Despite trepidation regarding the upcoming FOMC two-day policy meeting, investors began the fund-flows week ended September 21, 2016, on a more committed note after learning that August retail sales declined for the first month in five and that weekly jobless claims rose slightly to 260,000. For many these events lowered the likelihood of the Fed's hiking its key lending rate at its September meeting. While an Apple-inspired rally after the release of its new iPhone helped push the NASDAQ to new intraday highs, the uncertainty about what the Fed was going to do pressured financial issues, and a decline in oil prices weighed on energy stocks as traders expected an increase in oil exports from Libya and Nigeria.
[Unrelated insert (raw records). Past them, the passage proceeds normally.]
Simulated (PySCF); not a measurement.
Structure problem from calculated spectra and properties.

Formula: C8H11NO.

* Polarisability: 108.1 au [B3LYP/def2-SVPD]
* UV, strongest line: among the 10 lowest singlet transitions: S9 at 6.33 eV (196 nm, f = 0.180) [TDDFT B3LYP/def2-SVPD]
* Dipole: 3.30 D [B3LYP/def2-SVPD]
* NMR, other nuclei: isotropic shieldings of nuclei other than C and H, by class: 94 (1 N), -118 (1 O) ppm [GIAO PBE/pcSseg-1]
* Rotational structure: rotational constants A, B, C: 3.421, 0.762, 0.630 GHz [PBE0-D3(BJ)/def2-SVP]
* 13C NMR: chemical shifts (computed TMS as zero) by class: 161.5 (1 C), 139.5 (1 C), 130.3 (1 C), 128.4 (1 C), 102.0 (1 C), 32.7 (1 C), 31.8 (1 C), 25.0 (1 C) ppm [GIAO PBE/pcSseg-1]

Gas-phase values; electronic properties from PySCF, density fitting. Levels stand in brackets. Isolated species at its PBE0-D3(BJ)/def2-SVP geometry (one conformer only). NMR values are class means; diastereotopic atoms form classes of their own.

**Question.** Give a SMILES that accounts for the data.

Skittishness ahead of both Japan's and the U.S.'s central bank policy meetings hindered investor exuberance as they learned that home builder confidence rose in September to its highest reading in ten years. Instead, investors took a cautious approach, awaiting the policy announcements by both central banks on Wednesday, September 21. With many pundits ruling out a September rate increase in the U.S., the dollar began to weaken, strengthening the price of both oil and gold. Oil strengthened additionally on the news that military conflicts in Libya had impacted the country's crude oil exports and that Venezuelan President Nicolas Maduro had said the OPEC and non-OPEC nations were close to an agreement to cap oil output. On Wednesday stocks rallied after the Fed announced its intention to keep interest rates unchanged. Also, the BOJ introduced a new monetary policy keeping its deposit rate at negative 0.1%, but it added a yield curve control policy, which is supposed to create a steeper yield curve that should motivate banks to lend. At the end of the flows week the NASDAQ hit an all-time closing high after rising oil prices also lifted investor sentiment, as the dollar continued to weaken, and with the American Petroleum Institute's reporting a weekly decline in crude supplies.
For the third week in a row fund investors were net redeemers of fund assets (including those of conventional funds and exchange-traded funds [ETFs]), withdrawing a net $15.0 billion for the fund-flows week. Investors padded the coffers of taxable bond funds (+$5.0 billion) and municipal bond funds (+$0.5 billion), but they were net redeemers of money market funds (-$17.1 billion) and equity funds (-$3.4 billion).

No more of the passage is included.